One of the reasons I’m so out and proud and boisterous about being a big ol’ queerbo is that people always assume I’m straight. Even gay people.
Once, while working Long Beach Pride for Curve Magazine, I got asked by a patron “why is a straight girl like you selling a lesbian magazine.” I was holding my girlfriend’s hand at the time. I think we even kissed in front of her. I was also wearing an adorable cherry print vintage-style dress and rockabilly inspired make-up, which, to me at least, screams lesbian.
But that’s the thing, while I know how to spot a femme-dyke from miles away, a lot of people assume that if you don’t “look gay” you aren’t. As a femme, I feel like I have to prove my gayness more than if I was super butch or androgynous.
Still, the gayer I get, the femmier I get as well. I used to be such an awkward little dyke as a kid. Yes, so much of that was because I was fat and my mom put me in boy clothes because that’s all that fit, but a lot of it stemmed from simply being different.
Not only could I not dress like the other girls because their clothes didn’t fit me, but I didn’t want to be like the other girls because I found them to be obnoxiously obsessed about boys. So I tried dressing like the boys, because we both wanted the same thing (BOOBS!). That was a failure as well.
If I wasn’t like the boys and I wasn’t like the girls, then what was I?
The answer: really fucking gay.
Eventually, I found plus-size femme fashion and became comfortable with who I am and how I present my gender, but it took a long time to get there and not all of that was because of straight society. A large portion of my hesitation to dress femme and my desire to look more like a boy was the rejection I got early on from the lesbians I encountered.

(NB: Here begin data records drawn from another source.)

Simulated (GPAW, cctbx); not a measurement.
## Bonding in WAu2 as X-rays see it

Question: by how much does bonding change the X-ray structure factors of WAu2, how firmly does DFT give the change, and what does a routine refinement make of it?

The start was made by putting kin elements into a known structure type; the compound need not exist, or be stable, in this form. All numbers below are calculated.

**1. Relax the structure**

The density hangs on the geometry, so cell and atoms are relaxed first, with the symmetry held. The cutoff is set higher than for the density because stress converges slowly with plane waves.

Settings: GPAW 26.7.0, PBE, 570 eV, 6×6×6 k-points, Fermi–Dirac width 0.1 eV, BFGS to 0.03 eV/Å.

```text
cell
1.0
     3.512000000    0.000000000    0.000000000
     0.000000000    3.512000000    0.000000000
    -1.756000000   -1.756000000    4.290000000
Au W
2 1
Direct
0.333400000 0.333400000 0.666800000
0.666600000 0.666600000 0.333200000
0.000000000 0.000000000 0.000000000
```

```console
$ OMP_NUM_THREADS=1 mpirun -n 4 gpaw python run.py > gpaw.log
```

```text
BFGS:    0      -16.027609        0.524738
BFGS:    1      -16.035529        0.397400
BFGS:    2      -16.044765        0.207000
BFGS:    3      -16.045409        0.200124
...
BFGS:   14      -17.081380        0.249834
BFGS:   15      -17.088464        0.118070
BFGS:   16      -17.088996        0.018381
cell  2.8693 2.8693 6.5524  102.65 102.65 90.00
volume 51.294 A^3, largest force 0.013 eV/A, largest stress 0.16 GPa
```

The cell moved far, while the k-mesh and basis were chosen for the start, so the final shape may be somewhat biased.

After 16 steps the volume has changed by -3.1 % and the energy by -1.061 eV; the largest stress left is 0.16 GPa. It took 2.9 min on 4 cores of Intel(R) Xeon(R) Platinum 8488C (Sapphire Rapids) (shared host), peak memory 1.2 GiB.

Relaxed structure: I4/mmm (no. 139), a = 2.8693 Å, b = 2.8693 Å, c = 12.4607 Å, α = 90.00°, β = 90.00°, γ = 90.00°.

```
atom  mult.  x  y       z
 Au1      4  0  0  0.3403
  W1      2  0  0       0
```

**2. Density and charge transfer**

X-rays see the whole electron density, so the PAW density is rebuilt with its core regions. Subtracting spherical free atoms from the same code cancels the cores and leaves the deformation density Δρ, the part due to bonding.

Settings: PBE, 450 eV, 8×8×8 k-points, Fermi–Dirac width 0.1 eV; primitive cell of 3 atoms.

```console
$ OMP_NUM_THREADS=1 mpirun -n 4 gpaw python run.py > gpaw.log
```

It’s important to note the privilege that comes with passing for straight in the outside world before I go too far into my rant about how much it sucks looking straight in the queer world. I’m far more accepted and approachable by societal standards because I conform to gender stereotypes and people know where to place me in their safe little world of binary coding. I do not take the privilege I have for granted.
That said, it sucks being at gay events and having people question your gayness. It sucks being at a queer dance party and have no one hit on you because they don’t think they have a chance. I once was with a group of femme friends in SF and we were asked to leave a gay bar. They thought we were a bachelorette party.
It really sucks sitting writing your lesbian blog in a coffee shop full of dykes, all of which are hitting on each other, none of which are giving me a single glance.
My best friend once asked me (in not an all together kind way) why I feel the need to tell everyone I’m gay right off the bat. My response: “Because I’m sick of people assuming I’m straight.”
I’ve gotten past caring if straight cis-gendered guys think they have a chance with me (especially if they’re buying drinks) but I care a lot that queer people think they don’t have a chance with me.
What I really want more than anything in the world right now, even more than chocolate frozen custard, and I love chocolate frozen custard, is a giant tattoo on my forehead that says “I’m Queer, I Swear!”
Ok, maybe not on my forehead. I’d settle for my cheek. Or my arm.
At the very least, I’d like one on my wrist.
Maybe I should make fake tattoos so I wouldn’t be so committed to a single part of my body but could instead put “I’m Queer, I Swear!” on any part – or every part – of my body that I desired.
I don’t really care where I put it or what it says, as long as I can find some kind of gay sign big enough for the hot dyke across from me in the coffee shop right now to come over and say hi.
What about other femmes out there? Or LHBs (long-haired butches)? Any of you have this problem? If so, I may have to start selling those temporary tattoos after all.